Steve_Omohundro comments on Provably Safe AI: Worldview and Projects

Steve_Omohundro 12 Aug 2024 4:40 UTC
3 points
−3
Intervals are often a great simple form of “enclosure” in continuous domains. For simple functions there is also “interval arithmetic” which cheaply produces a bounding interval on the output of a function given intervals on its inputs: https://en.wikipedia.org/wiki/Interval_arithmetic But, as you say, for complex functions it can blow up. For a simple example of why, consider the function “f(x)=x-x” evaluated on the input interval [0,1]. In the simplest interval arithmetic, the interval for subtraction has to bound the worst possible members of the intervals of its two inputs. In this case that would be a lower bound of “0-1″ and an upper bound of “1-0” producing the resulting interval: [-1,1]. But, of course, “x-x” is always 0, so this is huge over-approximation. People have developed all kinds of techniques for capturing the correlations between variables in evaluating circuits on intervals. And you can always shrink the error by splitting the input intervals and doing “branch and bound”. But all of those are just particular implementation choices in proving bounds on the output of the function. Advanced AI theorem provers (like AlphaProof) can use very sophisticated techniques to accurately get the true bound on the output of a function.
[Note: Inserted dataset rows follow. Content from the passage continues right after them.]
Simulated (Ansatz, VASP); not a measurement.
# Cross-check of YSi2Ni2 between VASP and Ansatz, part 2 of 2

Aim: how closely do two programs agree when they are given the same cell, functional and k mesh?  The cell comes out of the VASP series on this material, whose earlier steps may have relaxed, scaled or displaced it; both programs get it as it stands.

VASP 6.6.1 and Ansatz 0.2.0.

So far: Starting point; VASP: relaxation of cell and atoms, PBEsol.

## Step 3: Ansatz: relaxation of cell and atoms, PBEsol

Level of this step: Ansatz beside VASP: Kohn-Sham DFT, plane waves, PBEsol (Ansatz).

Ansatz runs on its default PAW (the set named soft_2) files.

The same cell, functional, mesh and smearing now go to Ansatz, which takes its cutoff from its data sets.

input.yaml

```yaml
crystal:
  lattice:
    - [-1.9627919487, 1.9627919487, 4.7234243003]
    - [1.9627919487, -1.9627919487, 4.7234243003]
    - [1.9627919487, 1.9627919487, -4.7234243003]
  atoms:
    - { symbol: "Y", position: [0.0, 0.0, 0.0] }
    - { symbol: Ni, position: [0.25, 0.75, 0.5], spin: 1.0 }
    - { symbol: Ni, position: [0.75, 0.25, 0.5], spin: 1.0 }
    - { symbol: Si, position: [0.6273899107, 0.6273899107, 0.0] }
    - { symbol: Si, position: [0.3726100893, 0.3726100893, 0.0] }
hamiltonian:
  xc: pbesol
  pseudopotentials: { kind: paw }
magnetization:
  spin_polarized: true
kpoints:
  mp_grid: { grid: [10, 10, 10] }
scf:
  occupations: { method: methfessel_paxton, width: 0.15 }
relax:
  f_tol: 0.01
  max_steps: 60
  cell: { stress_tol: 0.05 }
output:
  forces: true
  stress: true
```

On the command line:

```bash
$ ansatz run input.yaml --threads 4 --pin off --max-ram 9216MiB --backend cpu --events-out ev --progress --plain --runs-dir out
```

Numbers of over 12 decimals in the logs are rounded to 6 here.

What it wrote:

But, it may be that it’s not a fruitful approach to try to bound the behavior of complex neural nets such as transformers. In our approach, we don’t need to understand or constrain a complex AI generating a solution or a control policy. Rather, we require the AI to generate a program, control policy, or simple network for taking actions in the situation of interest. And we force it to generate a proof that it satisfies given safety requirements. If it can’t do that, then it has no business taking actions in a dangerous setting.
- ryan_greenblatt 12 Aug 2024 6:07 UTC
  12 points
  14
  Parent
  Rather, we require the AI to generate a program, control policy, or simple network for taking actions in the situation of interest. And we force it to generate a proof that it satisfies given safety requirements. If it can’t do that, then it has no business taking actions in a dangerous setting.
  
  This seems near certain to be cripplingly uncompetitive^[1] even with massive effort on improving verification.
  ↩︎
  If applied to all potentialy dangerous applications.
- ryan_greenblatt 12 Aug 2024 6:02 UTC
  11 points
  7
  Parent
  I agree you can do better than naive interval propagation by taking into account correlations. However, it will be tricky to get a much better bound while avoiding having this balloon in time complexity (all possible correlations requires exponentional time).
  
  More strongly, I think that if an adversary controlled the non-determinism (e.g. summation order) in current efficient inference setups, they would actually be able to strongly influence the AI to an actualy dangerous extent—we are likely to depend on this non-determinism being non-adversarial (which is a reasonable assumption to make).
  
  (And you can’t prove a false statement...)
  
  See also heuristic arguments which try to resolve this sort of issue by assuming a lack of structure.